Bracing for an impending Supreme Court decision that could limit the reach of the Voting Rights Act, liberal legal experts and advocates are assessing what to do if the court strikes down a central part of the law. Addressing the annual convention of the liberal lawyers’ group the American Constitution Society, Rep. John Lewis, D-Ga., a pioneer of the civil rights movement, told an audience of more than 1,000 lawyers and law students in Washington, D.C., that as a young activist in the 1960s, he’d chosen to “get in trouble – good trouble, necessary trouble” using civil disobedience and street protests to win the right to vote. Now, Lewis said, “I think it’s time for all of us once again to get in trouble.” Referring to the high court’s imminent decision on Section 5 of the Voting Rights Act, Lewis said, “We’re at a crossroads. Something’s going to happen, maybe next Monday, maybe next Thursday, the court is going to say something.” Arguing that voting rights were in jeopardy, Lewis said “I think it’s time for all of us once again to get in trouble.”

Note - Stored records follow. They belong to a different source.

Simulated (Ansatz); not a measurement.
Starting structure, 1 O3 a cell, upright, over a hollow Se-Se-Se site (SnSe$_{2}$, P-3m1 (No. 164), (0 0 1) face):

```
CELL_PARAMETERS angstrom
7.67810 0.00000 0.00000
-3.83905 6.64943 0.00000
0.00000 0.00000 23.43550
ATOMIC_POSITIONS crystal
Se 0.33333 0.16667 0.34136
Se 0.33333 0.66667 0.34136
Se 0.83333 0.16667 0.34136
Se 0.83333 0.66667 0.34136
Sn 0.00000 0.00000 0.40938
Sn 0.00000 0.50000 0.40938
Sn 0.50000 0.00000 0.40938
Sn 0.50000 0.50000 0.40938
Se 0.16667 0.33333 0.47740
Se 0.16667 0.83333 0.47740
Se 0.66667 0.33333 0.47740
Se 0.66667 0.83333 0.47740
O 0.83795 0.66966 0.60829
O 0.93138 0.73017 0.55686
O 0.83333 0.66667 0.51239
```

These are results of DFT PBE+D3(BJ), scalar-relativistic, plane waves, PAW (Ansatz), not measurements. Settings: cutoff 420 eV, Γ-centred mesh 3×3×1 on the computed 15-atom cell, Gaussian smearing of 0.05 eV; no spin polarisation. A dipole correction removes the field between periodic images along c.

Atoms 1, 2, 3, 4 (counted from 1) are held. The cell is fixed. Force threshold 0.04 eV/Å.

In the Voting Rights Act case before the high court, Shelby County, Ala., is challenging the formula under which only some states, mostly in the South, are targeted and must get permission from the Justice Department or a federal court in Washington for any attempt to change voting procedures.
“What’s unique about Section 5 is that we’ve never (before) had a federal statute that singles out particular parts of the country for unique control by the federal government,” said New York University law professor Richard Pildes, a voting rights expert and a legal adviser to the 2008 Obama campaign.
Shelby County’s lawyers argue that the coverage formula, which relies on election data from the 1960s and 1970s to determine which places Section 5 applies to, is outdated.
If the court does strike down Section 5, “the most likely way they’ll do it is to go after the coverage formula,” Steven Shapiro, legal director at the American Civil Liberties Union, told the American Constitution Society meeting. “If the court goes down that road – and I hope they do not – the important takeaway is that’s not the end of the game. That just puts it all back on Congress’s hands.”